Saturday, February 19, 2011

The Teacher Tenure Bogeyman

A common misstatement of “teacher tenure” is repeated incessantly by certain politicians and in the media. Supposedly, past a certain probationary period, public school teachers cannot, come Hell or high water, be dismissed.

This is nonsense. From my experience, as a union member, a building-level union counselor and, later, an administrator, neither statute nor accurate practice supports this misapprehension.

About all that tenure assures is the teacher’s right to a process of review established to justify, if necessary, his or her dismissal. Tenure is the fair alternative to being dismissed merely because of administrative dislike or political expedience. It is not tenure that prevents bad teachers from dismissal; but, "politics."

I have participated in getting teachers dismissed. It is, in fact, extremely difficult to remove teachers from their positions, no matter how abominably they perform in the classroom, if they have friends or relatives in high places. Nor is it likely they will be touched if there is a teacher shortage. Law requires, not a competent teacher, but a licensed adult to “cover” a class. Licenses are cheaply obtained.

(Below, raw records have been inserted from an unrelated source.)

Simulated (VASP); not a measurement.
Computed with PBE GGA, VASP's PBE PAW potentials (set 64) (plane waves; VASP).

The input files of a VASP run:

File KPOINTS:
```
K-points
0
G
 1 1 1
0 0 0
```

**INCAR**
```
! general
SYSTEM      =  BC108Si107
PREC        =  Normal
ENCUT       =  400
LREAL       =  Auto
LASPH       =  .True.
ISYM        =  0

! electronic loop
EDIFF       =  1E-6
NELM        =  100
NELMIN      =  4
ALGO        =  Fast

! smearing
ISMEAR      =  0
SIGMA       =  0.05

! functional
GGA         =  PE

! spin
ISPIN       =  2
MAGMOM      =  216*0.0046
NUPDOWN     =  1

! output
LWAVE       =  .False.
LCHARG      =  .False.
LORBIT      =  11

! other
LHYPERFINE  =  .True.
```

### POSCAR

Administrators are busy people, almost always “putting out fires” in their school community. It is really too much to expect them to be able to fairly and consistently evaluate the teachers – often many teachers – in their school.

And then there is the third issue: careerism. Administrators make substantially more money than teachers, in general, and, at retirement, receive substantially higher pensions. In Pennsylvania, a superintendent who averages $150,00 a year (a low salary) in any three years of his or her career and has put in 30 years service in any capacity in a public school system, receives a base monthly pension of approximately $90,000/yr for life. (Variations may occur depending if transfers to other funds outside the state pension system are made at the time of settlement.)**

A classroom teacher whose highest three years of salary during 30 years of service average $65,000 will receive a base pension of $39,000 – less if withdrawals are made. The point? Teachers who “rock the boat” threaten not only an administrator’s possibility of promotion; but, also their retirement income.

Principals get promotions if they don’t rock the superintendent’s or other local politicians’ “boats,” or if they step on those teachers who might rock the boat for them. Promotion in public education administration is substantially political, rather than based on clear, widely accepted technical criteria.

So it is that teacher tenure impedes the expedient, not-to-be-reviewed dismissal of whistleblowers, or of academically demanding teachers, or of targets of some vehement though likely evanescent community unhappiness.

The fourth issue is cowardice. Some people want to be leaders and bask in the deference accorded them by their subordinates. But they cannot discipline their troops when needed. So the most glaring incompetence will be tolerated, especially if it is accompanied by obsequiousness.

To examine these issues further, see Teacher Evaluation: Educational Process for Pedagogical Improvement Or Punitive, Political Tool?
** The general formula is this: Base pension per year = 2% x (years of service) x (average of three highest yearly salaries). For example, 2% of 30years = 0.60 If superintendent's three highest paid years whenever they occurred were $130M, $150M, and $170M, averaging $150M, then 0.60 x $150M = $90 before transfers, deductions and adjustments. Many retire with both 40 years service and higher salary averages.